BOFIT Weekly Review 24/2026
China’s direct investments in Europe rose significantly last year
At the end of May, Rhodium Group and the Mercator Institute for China Studies (MERICS) jointly published their annual update of China’s foreign direct investment (FDI) flows to countries in the EU and the UK. China’s direct investments in Europe last year rose by 67 % to 16.8 billion euros. Following seven consecutive years of decline, investments have increased over the past two years, but at levels well below the peak years of 2016–2017, when China invested more than 40 billion euros annually in Europe. Last year, the EU and the UK accounted for nearly a quarter of China’s total FDI (17 % in 2024). About 60 % of Chinese outward FDI went to developed countries. The report estimates that the total value of Chinese FDI grew last year by 18 % to 69 billion euros, and was well over a third of the 2017 peak (182 billion euros).
Growth in FDI flows to Europe have been driven in particular by corporate merger & acquisition (M&A) transactions, with the value of such deals nearly doubling to 7.9 billion euros. Nearly half (44 %) of M&A activity involved just three transactions in the consumer electronics and gaming sector. Venture capital firm HongShan purchased Swedish consumer electronics manufacturer Marshall Group for 1.2 billion euros. Tencent purchased Cyprus-based game studio Easybrain for 1.1 billion euros, and a 25 % stake in Ubisoft’s Vantage Studios unit in France for 1.1 billion euros. Greenfield investment, however, remained the primary FDI channel, representing 51 % (8.9 billion euros) of inward FDI flows as construction work at e.g. the battery plants of CALB, CATL and Gotion got underway. Electric vehicle (EV) projects have kept Hungary as Europe’s top destination for Chinese FDI (3.9 billion euros), although its share fell from 32 % to 23 %. The next biggest recipients of Chinese FDI were Germany (2.5 billion euros) and France (1.9 billion euros).
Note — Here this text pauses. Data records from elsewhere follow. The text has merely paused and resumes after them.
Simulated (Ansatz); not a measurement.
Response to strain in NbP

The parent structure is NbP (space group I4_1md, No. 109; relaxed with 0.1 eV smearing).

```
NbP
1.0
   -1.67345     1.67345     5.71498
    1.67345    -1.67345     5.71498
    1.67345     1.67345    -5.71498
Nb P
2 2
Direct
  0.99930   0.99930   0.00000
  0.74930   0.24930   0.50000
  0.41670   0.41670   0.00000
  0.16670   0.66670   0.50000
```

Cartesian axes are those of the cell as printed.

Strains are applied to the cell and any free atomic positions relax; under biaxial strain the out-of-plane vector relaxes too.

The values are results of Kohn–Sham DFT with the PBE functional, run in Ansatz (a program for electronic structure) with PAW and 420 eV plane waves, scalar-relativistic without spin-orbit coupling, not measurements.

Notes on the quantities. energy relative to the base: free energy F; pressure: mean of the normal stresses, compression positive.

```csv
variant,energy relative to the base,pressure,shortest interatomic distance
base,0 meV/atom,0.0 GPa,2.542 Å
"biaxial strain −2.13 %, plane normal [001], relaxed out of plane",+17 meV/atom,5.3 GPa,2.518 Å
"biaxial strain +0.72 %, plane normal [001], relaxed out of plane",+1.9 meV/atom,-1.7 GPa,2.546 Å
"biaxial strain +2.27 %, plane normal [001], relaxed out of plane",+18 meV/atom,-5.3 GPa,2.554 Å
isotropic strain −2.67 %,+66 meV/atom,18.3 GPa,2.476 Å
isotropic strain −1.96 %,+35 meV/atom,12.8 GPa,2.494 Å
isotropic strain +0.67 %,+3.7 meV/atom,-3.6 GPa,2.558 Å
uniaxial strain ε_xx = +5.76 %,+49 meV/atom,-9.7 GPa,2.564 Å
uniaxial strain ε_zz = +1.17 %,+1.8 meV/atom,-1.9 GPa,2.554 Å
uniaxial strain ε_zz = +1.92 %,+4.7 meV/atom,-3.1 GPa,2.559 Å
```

The car industry remained the most important sector for Chinese investors in 2025. About 7.6 billion euros in investments – 45 % of all FDI (52 % of Chinese FDI in 2024 went to the car industry). Some 93 % of investment in the car industry went to EV value chains, particularly battery production. New investment to the ICT and energy sectors also grew. New investment in the energy sector increased six-fold to 1.2 billion euros, due largely to SDIC Power’s offshore wind farms in Scotland. A key project in the ICT sector is the construction of TikTok’s data centre in Finland.
Chinese investment flows to Europe now appear to be ebbing. The value of reported new greenfield projects fell last year to 5.2 billion euros (5.7 billion euros in 2024 and 16.9 billion euros in 2023), and new EV project announcements fell to 4 billion euros from a 2023 peak of 16.3 billion euros. Chinese firms appear to be shifting their emphasis in an increasing degree to exporting rather than investing in production abroad. The value of China’s goods exports to Europe grew by 9 % last year. Growth has been highest in those sectors that received heavy investment earliest. Battery exports rose by 43 %, automobiles 15 % (volume up 29 %) and wind turbine equipment 65 %. The shifting preference for exports rather than direct investment is reflected to some extent in artificial yuan weakness. For example, the yuan declined by 8.4 % against the euro last year. The IMF estimates that the yuan’s real effective (trade-weighted) exchange rate was undervalued by about 16 % as of October 2025. The move to exports, however, is also driven by domestic overcapacity, as well as the fact that Europe’s regulatory tightening and geopolitical uncertainty have dampened China’s enthusiasm for foreign investment. In December 2025, EU institutions reached an agreement on a reform of foreign investment screening regulations. Among other things, the new regulatory package obliges all member states to establish national monitoring mechanisms and extend their monitoring to include European subsidiaries in third countries. In addition, the European Commission has become more active in listing cases of violations the EU Foreign Subsidies Regulation (FSR), which bans companies from receiving foreign subsidies that distort competition. In March, the European Commission released a proposed version the Industrial Accelerator Act that would increase the local input requirement for FDI. Projects currently underway, however, are sufficient to sustain China’s FDI for Europe at a reasonable level in coming years.